How to solve double limit $\lim_{m\to\infty}[\lim_{n\to\infty}(\cos(m!\cdot \pi\cdot x))^{2n}]$

Question

Please provide some hints as to how to solve questions with double limits such as this:

$$\lim_{m\to\infty}\left[\lim_{n\to\infty}(\cos(m!\cdot \pi\cdot x))^{2n}\right]$$

One of the things I did was convert the original function to: $$e^{n\ln(\cos(m!\cdot\pi\cdot x)^2)}$$ and then change cosine into sine and take $t=1/m$, and try to use $$\lim \frac{\sin(m!\cdot\pi\cdot x)}{m!\cdot\pi\cdot x}$$ but that only messed it up even further. I obviously can't use L'Hopital as not both the numerator and denominator go to zero.

Another thing was to try to use the power series expansion, but that seemed even more complicated as there is still the power of 2n to deal with.

Please help! Thanks.

Answer 1

Hint: Look separately at $x$ irrational, $x$ rational.

If $x$ is irrational, then $\cos(m!\pi x)$ has absolute value less than $1$.

If $x$ is rational, say $\frac{a}{b}$ where $a$ and $b$ are integers, what is the value of $\cos(m!\pi x)$ for large enough $m$?

Detail: Suppose that $x$ is irrational. Fix $m$. Then $m!\pi x$ is not an integer multiple of $\pi$. It follows that $|\cos(m!\pi x)|\lt 1$. Let $c_m=\cos(m\pi x)$. Since $c_m$ has absolute value less than $1$, we have $\lim_{n\to\infty} c_m^{2n}=0$. Thus our double limit is $\lim_{m\to\infty} 0$, which is $0$.

Now suppose that $x$ is rational. Then we can assume that $x=\frac{a}{b}$, where $a$ and $b$ are integers. Without loss of generality we may suppose that $b$ is positive.

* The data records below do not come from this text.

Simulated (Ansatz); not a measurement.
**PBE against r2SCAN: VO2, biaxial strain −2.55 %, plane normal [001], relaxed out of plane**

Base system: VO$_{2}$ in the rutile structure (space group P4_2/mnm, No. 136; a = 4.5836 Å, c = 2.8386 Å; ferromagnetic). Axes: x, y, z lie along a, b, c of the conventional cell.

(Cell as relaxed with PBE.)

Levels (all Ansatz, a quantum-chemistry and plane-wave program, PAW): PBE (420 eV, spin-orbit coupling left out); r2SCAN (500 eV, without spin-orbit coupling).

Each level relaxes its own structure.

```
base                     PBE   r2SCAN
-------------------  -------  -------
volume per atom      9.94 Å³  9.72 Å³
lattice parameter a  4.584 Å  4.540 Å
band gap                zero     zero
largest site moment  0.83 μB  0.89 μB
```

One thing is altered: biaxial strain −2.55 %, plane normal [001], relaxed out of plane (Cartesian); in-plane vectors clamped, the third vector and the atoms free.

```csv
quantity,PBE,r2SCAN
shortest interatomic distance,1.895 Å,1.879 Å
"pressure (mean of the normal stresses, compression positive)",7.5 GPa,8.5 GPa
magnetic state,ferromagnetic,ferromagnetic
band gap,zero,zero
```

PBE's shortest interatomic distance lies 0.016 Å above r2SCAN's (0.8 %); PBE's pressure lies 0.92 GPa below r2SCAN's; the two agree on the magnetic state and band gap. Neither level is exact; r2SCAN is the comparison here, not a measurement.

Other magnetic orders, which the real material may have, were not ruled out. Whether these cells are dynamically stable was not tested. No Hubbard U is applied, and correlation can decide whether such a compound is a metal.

Let $m\ge b$. Then $m!x=(b-1)!a$. Thus $m!\pi x$ is an integer multiple of $\pi$. It follows that $\cos(m!\pi x)=\pm 1$, and therefore $(\cos(m!\pi x))^{2n}=1$. Thus for any $m\ge b$, we have $$\lim_{n\to\infty} (\cos(m!\pi x))^{2n}=1.$$ We conclude that $$\lim_{m\to\infty}\left[ \lim_{n\to\infty} (\cos(m!\pi x))^{2n} \right]=1.$$